Wednesday, August 8, 2007

La Reproduction Interdite


Is the Magritte painting, Not To Be Reproduced (La Reproduction interdite) 1937, dystalgic or nostalgic?

Discuss.

7 comments:

Unknown said...

I think that it describes a very present moment at first glance. I feel like that guy most mornings. The suit and haircut induce a sense of nostalgia, but I certainly couldn't ascribe that quality to the painting in general. I wonder if we can call the combination of nostalgia for the style of dress in the painting with the anxiety present in the image, "dystalgia." I'm going to say, maybe. I am however, nostalgic for when I was capable of giving a less ambivalent answer.

Anonymous said...

First impulse? Nostalgic. Emphatically so, as it's a Magritte. World-views are generally expanded (distored?) by that brand of surrealism in the late-teens. At that age, every other thing is a revelation, and Magritte further solidifies your nascent conviction that in art, everything is not only permitted but encouraged.

However, sitting here now, this picture actually makes me nostalgic for when I believed that.

Unknown said...

bret....painfully true on both counts: everything being permitted and encouraged, and your nostalgia/lament for your loss of faith in the ideal...
But if this is any consolation- someone once said Blake's idea of Heaven was a place in which everything is permitted and forgivness is the only law. Maybe as an art practice this can never be truly attained, but somehow it can be attempted i'd say.
i picked the painting for this reason: i would say nostalgia is primarily a solipsistic condition. Sure it can become a collective condition too...the rememberance of an experience in common etc..
But i think nostalgia at least begins in the singular feedback loop between one's self and one's memory/experience.
So although i would agree that we can have nostalgic feelings for an old painting such as this one, I think the painting itself is dystalgic (despite our being savvy to the surrealist tropes involved).. i like to think that it breaks the typical feedback loop of the self (reflection) by impeding/ignoring its own gaze so to speak. So i think the condition of dystalgia begins in the rupture of memorial experience, whether it is recent or distant past.
Funny...I can't help think of the scene in that movie sexy beast where the villan turns on his mark and says:
"Stare at the back of your own fucking head"

Corrina Peipon said...

Does anyone know what the book is?

Anonymous said...

This painting actually has nothing to do with new-freedom/squashed freedom banalities. My first response was lazily aimed at a type, not at the artwork.

There are so many signs for looking back in this picture, so many nostalgic cues, but the surprise in the mirror knocks you off that sepia-toned track.

This painting is dystalgic because is begins with nostalgia but takes you elsewhere. That new position is as yet undefined, but being aware that you've diverged from nostalgia is a good first step.

Also, never saw Sexy Beast. Queue worthy?

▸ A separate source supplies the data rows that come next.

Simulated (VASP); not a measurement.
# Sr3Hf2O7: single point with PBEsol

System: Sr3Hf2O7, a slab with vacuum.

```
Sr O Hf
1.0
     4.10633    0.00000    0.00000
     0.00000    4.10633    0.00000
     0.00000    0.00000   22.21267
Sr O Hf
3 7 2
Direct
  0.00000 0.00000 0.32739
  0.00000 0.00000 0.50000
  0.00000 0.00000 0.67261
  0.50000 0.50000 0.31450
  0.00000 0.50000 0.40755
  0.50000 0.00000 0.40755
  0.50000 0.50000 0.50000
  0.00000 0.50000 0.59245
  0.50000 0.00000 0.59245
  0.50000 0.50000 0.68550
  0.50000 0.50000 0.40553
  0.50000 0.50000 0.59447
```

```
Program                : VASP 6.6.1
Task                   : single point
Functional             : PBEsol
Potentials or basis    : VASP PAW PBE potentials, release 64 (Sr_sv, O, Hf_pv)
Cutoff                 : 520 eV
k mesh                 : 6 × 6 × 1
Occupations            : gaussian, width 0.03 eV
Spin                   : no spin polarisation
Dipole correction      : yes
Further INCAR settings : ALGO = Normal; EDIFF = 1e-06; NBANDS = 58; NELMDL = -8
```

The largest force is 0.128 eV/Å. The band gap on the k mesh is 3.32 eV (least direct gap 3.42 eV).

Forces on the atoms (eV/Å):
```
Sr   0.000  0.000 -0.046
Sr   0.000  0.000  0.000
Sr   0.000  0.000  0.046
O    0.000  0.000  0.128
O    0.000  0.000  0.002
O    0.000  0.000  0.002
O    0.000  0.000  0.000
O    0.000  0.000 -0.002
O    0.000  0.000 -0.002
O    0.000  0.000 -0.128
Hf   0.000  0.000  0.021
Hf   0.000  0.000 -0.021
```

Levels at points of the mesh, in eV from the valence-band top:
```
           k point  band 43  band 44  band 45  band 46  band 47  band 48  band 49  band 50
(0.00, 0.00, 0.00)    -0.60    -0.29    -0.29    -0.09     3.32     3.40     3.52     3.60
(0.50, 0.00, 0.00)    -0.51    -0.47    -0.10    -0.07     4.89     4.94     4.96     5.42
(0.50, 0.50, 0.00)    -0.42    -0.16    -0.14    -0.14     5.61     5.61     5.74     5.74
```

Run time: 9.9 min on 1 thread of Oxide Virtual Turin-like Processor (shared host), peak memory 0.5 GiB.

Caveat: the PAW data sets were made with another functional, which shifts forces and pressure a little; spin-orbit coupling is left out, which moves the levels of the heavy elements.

I think the book is Proust (rimshot).

Anonymous said...

the book is the european equivalent to the zagat restaurant guide of the day.....well actually...it is Aventures d'Arthur Gordon Pym, by E A Poe...thank god it isnt proust...nothing against proust but it would have made the painting languish in nostalgia completely.. which would suck in my opinion....

sexy beast is worth renting...it is flawed- some bad editing and artsy indulgences, but the story is good and so is the acting....vaguely reminds me of a movie called The Hit with Terrence Stamp and John Hurt...another british gangster film, set in spain

Jwest said...

Its a hard call on this one - at the time of the painting, definitely a picture of dystalgia - looking at the back of a man looking at himself looking back - not seeing himself in the present. Euan, I think you've are right on about the individual experience of dystalgia. This makes sense to me as alot of the dystalgia I hear comes from individuals' "youth" or their "time" in history - which becomes the "best" to that person; and for them, it probably is (for both the sense of comfort and sometimes a sense of arrogance) - a way to ease the pain of change.